Ridgmar Mall is a very sad place these days. The once-thriving complex now looks more like the setting of some post-apocalyptic abandoned-city movie –– and not even a blockbuster. Like, one with Pauly Shore as the lead. Neimans is gone, Dillard’s has one foot out of the door, and countless little kiosks and storefronts sit empty. On a recent visit, someone panhandled me just outside of Old Navy. Not in the parking lot. Inside the mall.

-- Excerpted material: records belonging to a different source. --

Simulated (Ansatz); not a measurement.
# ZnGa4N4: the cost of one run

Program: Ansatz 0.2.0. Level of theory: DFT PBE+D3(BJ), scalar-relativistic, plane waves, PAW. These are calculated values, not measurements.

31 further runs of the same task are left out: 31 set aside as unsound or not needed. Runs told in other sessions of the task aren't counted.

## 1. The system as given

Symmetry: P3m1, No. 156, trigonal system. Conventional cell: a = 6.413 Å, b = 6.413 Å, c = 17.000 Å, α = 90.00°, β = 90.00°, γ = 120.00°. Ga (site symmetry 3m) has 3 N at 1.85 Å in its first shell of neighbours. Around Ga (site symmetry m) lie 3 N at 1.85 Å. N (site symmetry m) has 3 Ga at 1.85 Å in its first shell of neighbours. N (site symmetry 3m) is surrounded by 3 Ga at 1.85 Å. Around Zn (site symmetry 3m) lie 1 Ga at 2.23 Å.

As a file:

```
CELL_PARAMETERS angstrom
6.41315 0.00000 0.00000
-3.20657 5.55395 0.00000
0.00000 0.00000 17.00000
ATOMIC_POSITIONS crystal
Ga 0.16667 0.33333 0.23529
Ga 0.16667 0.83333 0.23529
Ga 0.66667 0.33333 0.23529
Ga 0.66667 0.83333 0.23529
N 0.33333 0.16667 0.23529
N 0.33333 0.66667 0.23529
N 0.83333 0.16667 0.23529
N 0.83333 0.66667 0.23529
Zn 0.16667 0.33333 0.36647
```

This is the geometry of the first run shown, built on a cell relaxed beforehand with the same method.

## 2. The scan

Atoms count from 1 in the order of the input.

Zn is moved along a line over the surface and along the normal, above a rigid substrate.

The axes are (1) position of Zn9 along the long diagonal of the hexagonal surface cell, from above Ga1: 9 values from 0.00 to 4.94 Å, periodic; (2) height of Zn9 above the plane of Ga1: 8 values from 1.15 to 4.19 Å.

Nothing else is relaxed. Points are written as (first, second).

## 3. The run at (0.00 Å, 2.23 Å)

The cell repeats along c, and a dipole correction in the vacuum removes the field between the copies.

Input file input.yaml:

As a Westside native and child of the ’80s and ’90s who grew up thinking John Hughes flicks were more anthropological studies than cinematic brain candy, Ridgmar Mall played an important role in shaping my social construct –– at least my imagined one. Every shop was a like a clique badge: The skateboard shop was where the bad kids hung out, the athletic shoe place was a popular jock haunt, the record store is where the stoner musicians would loiter, the theater kids practically lived at the novelty gift shop, and the Neiman Marcus makeup counter was for rich out-of-your-league girls. I mostly hung out in the food court for obvious reasons.
Now Ridgmar Mall is a sinking ship, and that makes it all the more curious that someone would open something as niche as a waffle bar in the belly of the starving beast. But here comes Pinky’s Waffle Bar (1710 Green Oaks Rd, 682-438-2328) between the locked doors of Dillard’s’ bottom floor and the everything’s-five-dollars shop. The tiny corner eatery isn’t anywhere near the food court, where staples of American cuisine such as Subway and Chick-fil-A sling their grub. I’m sure Pinky’s’ location probably worked to its advantage as a sugary ambush for exiting Dillard’s customers. But without that foot traffic, Pinky’s must be feeling the pinch.
(Soapbox warning.) The first time I tried to visit the waffle bar, the place was closed due to the Day Without Immigrants protest. To me, that made the eatery even cooler. At every restaurant where I’ve ever worked, the kitchens were staffed with mostly Mexicans. At every restaurant you currently love or have ever loved, Mexican employees are the backbone of the operation –– even the ones where a lily-white person in a chef’s coat gets all the credit. Some of the hardest-working people I’ve ever met came to this country illegally to escape abject poverty and hopelessness (or worse), got a low-paying kitchen job well below their talent level, and rose to become, not only great chefs, but proud, tax-paying citizens of this country. Maybe anyone who doesn’t think that’s the true American dream should re-read Emma Lazarus’ sonnet emblazoned on the Statue of Liberty. (We now return to our regularly scheduled column.)
When I went back to Pinky’s, it was the height of the lunch hour, and I was the only one there. I watched as one of the mall custodial staffers carefully dusted the fake plants that surround the bottom of a nearby stairwell.
Pinky’s offers seven or eight varieties of gourmet waffles, ice cream, and blended, frappy beverages. But this isn’t just some frozen Eggo slathered in Mrs. Butterworth’s. Pinky’s is the brainchild of Chef Maritza Sepulveda, who worked at Eddie V’s in Houston and on West 7th Street. The bill of fare is sophisticated, if playful.
On my solo visit, I went for the Blue Waffle ($8), an airy, crunchy treat that was pulled hot out of the iron and topped with blueberries, blueberry syrup, a creamy lemon curd, slivers of toasted almonds, and a generous hillock of Henry’s Homemade Ice Cream. The gooey, sweet morsel was a nuanced balance of textures, flavors, and pure, childhood-level giddiness. It was so filling I couldn’t finish the dinner-plate-sized portion.
I would have given that guy in front of Old Navy a dollar if he had told me he wanted a Pinky’s waffle and not some made-up story about needing to fill his gas tank.